The revision 0x300 generic error data entry is different
from the old version, but currently iterating through the
GHES estatus blocks does not take into account this difference.
This will lead to failure to get the right data entry if GHES
has revision 0x300 error data entry.
Update the GHES estatus iteration to properly increment using
acpi_hest_get_next, and correct the iteration termination condition
because the status block data length only includes error data length.
Clear the CPER estatus printing iteration logic to use same macro.
Signed-off-by: Dongjiu Geng <[email protected]>
CC: Tyler Baicar <[email protected]>
---
drivers/acpi/apei/apei-internal.h | 5 -----
drivers/firmware/efi/cper.c | 7 +------
include/acpi/ghes.h | 5 +++++
3 files changed, 6 insertions(+), 11 deletions(-)
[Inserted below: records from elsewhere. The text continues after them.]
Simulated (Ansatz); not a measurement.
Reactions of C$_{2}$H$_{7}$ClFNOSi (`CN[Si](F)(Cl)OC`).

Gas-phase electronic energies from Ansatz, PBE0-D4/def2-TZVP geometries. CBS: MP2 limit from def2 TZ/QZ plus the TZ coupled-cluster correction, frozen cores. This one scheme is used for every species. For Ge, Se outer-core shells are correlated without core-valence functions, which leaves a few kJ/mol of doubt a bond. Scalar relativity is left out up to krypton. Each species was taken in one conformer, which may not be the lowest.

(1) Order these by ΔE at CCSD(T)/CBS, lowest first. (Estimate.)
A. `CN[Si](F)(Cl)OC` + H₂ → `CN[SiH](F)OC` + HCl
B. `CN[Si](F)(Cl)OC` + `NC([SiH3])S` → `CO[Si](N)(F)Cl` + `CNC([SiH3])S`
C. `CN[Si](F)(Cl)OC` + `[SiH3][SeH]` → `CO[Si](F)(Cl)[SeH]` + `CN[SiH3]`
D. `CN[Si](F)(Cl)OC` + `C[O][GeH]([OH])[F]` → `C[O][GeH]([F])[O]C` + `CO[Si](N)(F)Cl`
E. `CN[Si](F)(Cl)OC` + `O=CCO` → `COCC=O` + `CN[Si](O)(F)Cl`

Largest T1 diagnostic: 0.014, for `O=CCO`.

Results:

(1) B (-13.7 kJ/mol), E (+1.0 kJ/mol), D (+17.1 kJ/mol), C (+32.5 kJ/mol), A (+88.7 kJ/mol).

diff --git a/drivers/acpi/apei/apei-internal.h b/drivers/acpi/apei/apei-internal.h
index 6e9f14c0a71b..cb4126051f62 100644
--- a/drivers/acpi/apei/apei-internal.h
+++ b/drivers/acpi/apei/apei-internal.h
@@ -120,11 +120,6 @@ int apei_exec_collect_resources(struct apei_exec_context *ctx,
struct dentry;
struct dentry *apei_get_debugfs_dir(void);
-#define apei_estatus_for_each_section(estatus, section) \
- for (section = (struct acpi_hest_generic_data *)(estatus + 1); \
- (void *)section - (void *)estatus < estatus->data_length; \
- section = (void *)(section+1) + section->error_data_length)
-
static inline u32 cper_estatus_len(struct acpi_hest_generic_status *estatus)
{
if (estatus->raw_data_length)
diff --git a/drivers/firmware/efi/cper.c b/drivers/firmware/efi/cper.c
index 48a8f69da42a..dff454321160 100644
--- a/drivers/firmware/efi/cper.c
+++ b/drivers/firmware/efi/cper.c
@@ -606,7 +606,6 @@ void cper_estatus_print(const char *pfx,
const struct acpi_hest_generic_status *estatus)
{
struct acpi_hest_generic_data *gdata;
- unsigned int data_len;
int sec_no = 0;
char newpfx[64];
__u16 severity;
@@ -617,14 +616,10 @@ void cper_estatus_print(const char *pfx,
"It has been corrected by h/w "
"and requires no further action");
printk("%s""event severity: %s\n", pfx, cper_severity_str(severity));
- data_len = estatus->data_length;
- gdata = (struct acpi_hest_generic_data *)(estatus + 1);
snprintf(newpfx, sizeof(newpfx), "%s%s", pfx, INDENT_SP);
- while (data_len >= acpi_hest_get_size(gdata)) {
+ apei_estatus_for_each_section(estatus, gdata) {
cper_estatus_print_section(newpfx, gdata, sec_no);
- data_len -= acpi_hest_get_record_size(gdata);
- gdata = acpi_hest_get_next(gdata);
sec_no++;
}
}
diff --git a/include/acpi/ghes.h b/include/acpi/ghes.h
index 9f26e01186ae..9061c5c743b3 100644
--- a/include/acpi/ghes.h
+++ b/include/acpi/ghes.h
@@ -113,6 +113,11 @@ static inline void *acpi_hest_get_next(struct acpi_hest_generic_data *gdata)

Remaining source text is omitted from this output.